And I know there are a hundred answers to this, because that's why you wrote a book about it.
But how did that happen?
Well, there's various elements.
I mean, certainly the indigo trade is a piece of it.
Indigo is this color that captivates the whole world.
And this is why I use the phrase, you know,
my people gave sound to the world's favorite color.
There is something about blue
that captivates the imagination.
The indigo trade is an early and clear example
of a global desire to harness blue beauty
into personal possession.
Indigo blue bound up the world's taste, and traders crisscross the earth on merchant pathways
to satisfy the yearning for it.
European explorers in West Africa, agents of the transatlantic slave trade, often notice
the predilection for and production of indigo along the African coast.
According to traditional Europe cosmology, blue affects balance and harmony.
But with the slave trade, a harrowing change came.
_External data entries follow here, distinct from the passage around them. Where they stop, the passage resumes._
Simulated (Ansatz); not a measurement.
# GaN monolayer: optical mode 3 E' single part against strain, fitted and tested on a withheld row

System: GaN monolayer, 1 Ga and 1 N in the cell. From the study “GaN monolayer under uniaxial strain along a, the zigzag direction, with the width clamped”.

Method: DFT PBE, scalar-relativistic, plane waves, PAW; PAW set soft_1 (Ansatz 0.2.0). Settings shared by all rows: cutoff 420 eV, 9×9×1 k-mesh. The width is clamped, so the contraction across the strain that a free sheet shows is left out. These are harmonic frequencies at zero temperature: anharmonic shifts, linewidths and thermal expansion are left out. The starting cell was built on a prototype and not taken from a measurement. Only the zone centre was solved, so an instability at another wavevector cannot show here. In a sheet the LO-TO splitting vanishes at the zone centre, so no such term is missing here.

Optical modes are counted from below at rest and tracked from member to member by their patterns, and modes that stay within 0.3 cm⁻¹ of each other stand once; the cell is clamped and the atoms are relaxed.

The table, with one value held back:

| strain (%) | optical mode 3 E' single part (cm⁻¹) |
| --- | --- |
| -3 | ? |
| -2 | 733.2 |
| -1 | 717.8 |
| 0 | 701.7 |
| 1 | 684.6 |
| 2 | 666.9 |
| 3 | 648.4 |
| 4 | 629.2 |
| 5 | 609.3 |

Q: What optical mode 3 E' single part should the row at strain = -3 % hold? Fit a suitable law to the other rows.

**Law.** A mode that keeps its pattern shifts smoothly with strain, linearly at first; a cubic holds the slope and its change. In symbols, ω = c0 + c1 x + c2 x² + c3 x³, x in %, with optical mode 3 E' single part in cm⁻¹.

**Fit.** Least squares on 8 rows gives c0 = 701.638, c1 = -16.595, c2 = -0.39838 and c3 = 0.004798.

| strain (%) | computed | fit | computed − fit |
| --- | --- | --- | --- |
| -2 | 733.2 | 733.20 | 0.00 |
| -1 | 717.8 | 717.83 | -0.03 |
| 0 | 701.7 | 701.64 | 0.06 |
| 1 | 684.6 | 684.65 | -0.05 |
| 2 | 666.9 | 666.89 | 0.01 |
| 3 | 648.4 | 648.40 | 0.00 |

Blue became a tool of global imbalance.
Imagine being a craftsperson, fulfilling a divine purpose,
exchanging your blue for other goods in a bustling market.
And then one day you find your meanings turned upside down.
You no longer sell or trade the blue.
You yourself are sold.
For me, there's an inception point to be found
when people, West Africans who have been creating blue,
or items have been cultivating indigo,
have been using blue dye,
experience what had to have been a sort of profound horror
and disorientation by finding themselves
no longer just cultivators of indigo, but
traded for indigo.
To imagine what it meant to be someone who crafted and then seeing oneself literally
traded for a block of dye.
That moment, and of course it's not one moment, it's multiple moments, there's something
at the heart of that relationship to be found in that encounter.
And then of course there's indigo plantations and it's a very difficult crop to cultivate
in during enslavement.
And yet, the people still love the color blue and still want to wear blue.
And so that too, even in this devastating circumstances, there's still this appeal
and a sense of beauty and delight. And that to me is the fundamentally
human part that was not destroyed no matter the brutality. So there's
some historical, you know, elements to why blue matters.
But to your point about indigo, in a sense, is indigo kind of the
bluest of blue?
Oh, that's a good question.
I don't know because I, yes, but then I think about
the Langston Hughes poem about daybreak in Alabama,
the way the blue, the blue of the sky in the deep south
in the summer months, right?
It's a different blue, but it's really important.
So there's a number of them.
In the book, you refer to the the writer Amiri Baraka. Yes.
The term for Black Americans, blues people. What does it mean to be a blues people?
So it's such a good question because Baraka's description of blues people is he pays particular attention to the way that Black Americans, in a sense, stood apart from
the American project, sort of sitting on the underside and therefore witnessing its limitations
and reaching for a deeper kind of humanity, right, and expressing that musically and being
a part of a world that was much bigger than the particular, it's a Vat Nation state.
I'm so interested in, you know,
Baraka's conception of blues people on the one hand,
and then Albert Murray's on the other,
another one of my favorite writers
who talked a great deal about how black Americans
were so fundamentally American.
The blue note is actually sort of the variation
on this fundamentally American
thing that actually is part of what creates Americana itself, right?
So there's a spectrum of relationships, a vexed relation.
And the vexation is about the American project is also directly connected for me to why it
was so important to have a sense of the international
landscape of blackness and blueness in the book because there are all these arteries
of connection across the globe, echoes, repetitions, and even intimacies and mutual inspiration.
So it's a sort of both and.
There's a particular relationship of blueness in connection with
the American project, but then there's also this global sense of a blues people in the
context of modernity, generally speaking.
You also write that, quote, there was a time before black, but not before blues. And there
seems to be kind of a dialectic at work between blue and black.
How you suggest that black people were blue before they were black and they became more
blue through becoming black.
Can you explain that?
Yeah, I mean, and that is about the melancholy in some of blueness. It was really important for me to be clear
that I wasn't making a case
that there's something essential about blackness, right?
It's not inherent.
It's a social creation.
Even though I'm talking about a lot of spiritual aspects,
right, but this is something that is made by history.
But even before the category of blackness,
you have the sort of devastation of the cruelty
of human beings to one another.
And also you have a desire for beauty that turns cruel,
that means people will be cruel to one another.
So I wanted to both attend to the power of the particulars of this history, but to do
so in a way that made clear that this is a consequence of some human choices, which I
think we always have to be aware of because, you know, when we tell the past with that
awareness and we actually then become cognizant of how important it is for us to make different kinds of choices today. So blueness in the sense of
melancholy but also blueness in the sense of being captivated by the beauty
of the color blue. Those both precede the sort of construct of blackness but then
blackness gets bound up very deeply with both of them.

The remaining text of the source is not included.